Negatives / challenges yet to overcome:

  • The inability of the forks to unify into a single community plays into MySQL's pocket. When we want to talk about the ecosystem as a whole, it will be known as the "MySQL ecosystem", since no alternative community exists or is in sight. As the owner of MySQL (and the mysql.com domain) Oracle is the main benefactor of this state.
  • Once forks get more usage, they will increasingly suffer from the lack of a free MySQL manual. Writing one from scratch will be a lot of work. I hope to contribute to that effort one day.
  • Duplicate work: MariaDB and Percona publish their original work as GPL, but Oracle wants copyright assignment for anything going into MySQL. For instance, a lot of duplicate work has gone into cleaning up compiler warnings from the code: done first by Drizzle, then MariaDB, then again separately by MySQL.
  • While we seem to be doing ok for now, it cannot be healthy in the long term to just work from separate trees. For instance the new replication API and group commit developed at MariaDB is a significant change, there is no way Oracle will be able to independently reverse engineer a compatible API. Sooner or later, such incompatibilities in key areas of the server will lead to divergence.
  • Despite both MySQL and MariaDB now paying more attention to new patches coming from the wider ecosystem, it seems they are still struggling to keep up and at any given time there are a handful of interesting plugins or patches that one needs to download separately. (This is another topic I intend to come back to at a later date.)
  • The year and all the "restructuring" has taken its toll on the community though. It seems to me that for instance posts on Planet MySQL are down almost 50% from what they used to be. Interestingly this is also the case for the independent consultants that used to top the list of most frequent bloggers, so its not just that there are less bloggers, also the active ones blog less.

Conclusions

The picture of the MySQL ecosystem drawn here is one where vendor interests dominate, and to match that also contributors that are not vendor publish their new code in isolation from others. Despite this, there is significant progress going on, and eventually new code "diffuses" itself into all the different forks/distributions.

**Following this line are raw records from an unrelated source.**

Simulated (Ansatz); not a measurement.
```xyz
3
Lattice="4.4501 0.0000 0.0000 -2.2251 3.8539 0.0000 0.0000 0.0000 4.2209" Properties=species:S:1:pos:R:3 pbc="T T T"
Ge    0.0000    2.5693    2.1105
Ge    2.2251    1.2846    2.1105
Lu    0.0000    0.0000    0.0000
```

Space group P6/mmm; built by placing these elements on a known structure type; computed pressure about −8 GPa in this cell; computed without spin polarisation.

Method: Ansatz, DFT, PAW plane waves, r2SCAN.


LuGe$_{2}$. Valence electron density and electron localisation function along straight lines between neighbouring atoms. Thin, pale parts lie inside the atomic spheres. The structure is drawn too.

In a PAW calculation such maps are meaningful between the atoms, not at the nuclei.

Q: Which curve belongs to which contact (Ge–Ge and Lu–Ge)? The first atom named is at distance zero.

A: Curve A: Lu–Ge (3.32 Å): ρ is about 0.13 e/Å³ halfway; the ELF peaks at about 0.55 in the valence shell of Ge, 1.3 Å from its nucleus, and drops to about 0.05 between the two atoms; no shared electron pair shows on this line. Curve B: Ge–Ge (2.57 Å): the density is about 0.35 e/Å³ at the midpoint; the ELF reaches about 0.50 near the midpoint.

We are well familiar with governance models for open source like the Benevolent Dictator model (Linus and others) or the Apache Model (core team with +1/-1 votes). The MySQL ecosystem is none of these, yet it seems to be quite productive anyway. I've been thinking I will start calling this mode of development the "Federalist model" of open source development, where different actors co-operate without co-operating, or rather, exchange and merge patches in a peer-to-peer fashion, communicating with each other but without seeing any one party as a leader of the others.

Thanks to bzr and the GPL, this seems to work surprisingly well, as MySQL has never seen so much interesting progress as it does today.

I think the two biggest external contributions to MySQL are HandlerSocket and everything Yasufumi Kinoshita has done for InnoDB/XtraDB/XtraBackup.

I doubt that external actors will ever come together unless there is a forum in which we are all equal participants. Such a forum does not exist today. By this I mean there is not the equivalent of an Apache project for external MySQL development.

What are the rules for the community in MariaDB? Everything on http://mariadb.org/about.html links to askmonty.org and montyprogram.com. On http://montyprogram.com/community I am told to see the main MariaDB page (recursion!) and http://kb.askmonty.org/v/contributing-to-the-mariadb-project which makes me think that MariaDB == MPAB.

How is the Facebook patch abandoned? The Google patch has not been updated for more than a year but the Facebook patch is derived from 5.1.47 and eventually will be updated for 5.1.52. It isn't a community project nor is it meant for end users but neither of those are preconditions for not being abandoned.

There was not a total lack of focus on performance in 5.1 as it included the InnoDB plugin. But that was done when InnoDB and MySQL were separate companies.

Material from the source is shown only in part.